Banks v Goodfellow (1870) LR 5 QB 549 is the leading case for establishing the test of testamentary capacity. The test is based on the four questions:
· Does the willmaker understand the nature and effect of making a will?
· Does the willmaker know the nature and extent of his or her assets?
· Does the willmaker comprehend, understand and appreciate the claims to which may be brought?
· Is the willmaker affected by a mental disorder influencing the disposal of his or her assets?
Ryan v Dalton; Estate of Ryan [ 2017 ] NSWSC 1007 is a more recent case which reiterates the importance for solicitors to be careful when preparing Wills for clients, where capacity is in doubt.
Mr Ryan signed a Will in 2011. He was 87 years old at the time, and gave instructions to his long-term solicitor to prepare a Will which divided his estate equally between his three children.

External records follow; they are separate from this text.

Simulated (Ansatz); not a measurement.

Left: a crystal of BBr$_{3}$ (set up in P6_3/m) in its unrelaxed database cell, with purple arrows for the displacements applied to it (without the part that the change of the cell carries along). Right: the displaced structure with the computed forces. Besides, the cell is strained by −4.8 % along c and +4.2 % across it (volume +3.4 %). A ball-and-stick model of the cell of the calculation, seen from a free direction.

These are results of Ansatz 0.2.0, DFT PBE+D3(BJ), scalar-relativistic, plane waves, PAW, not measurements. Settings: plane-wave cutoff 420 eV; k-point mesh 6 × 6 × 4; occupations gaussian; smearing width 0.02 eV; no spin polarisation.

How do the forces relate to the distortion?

In 2013, Mr Ryan gave instructions again to his long-term solicitor to update his Will, to divide his estate equally between his three children and de facto spouse, even though it was always agreed between Mr Ryan and his de facto partner that their financial affairs remained separate and neither would have recourse to either persons estate.
Mr Ryan died in 2014 at the age of 90, and when the application for Probate was being made, it was intended to apply for the grant of Probate of the 2013 Will.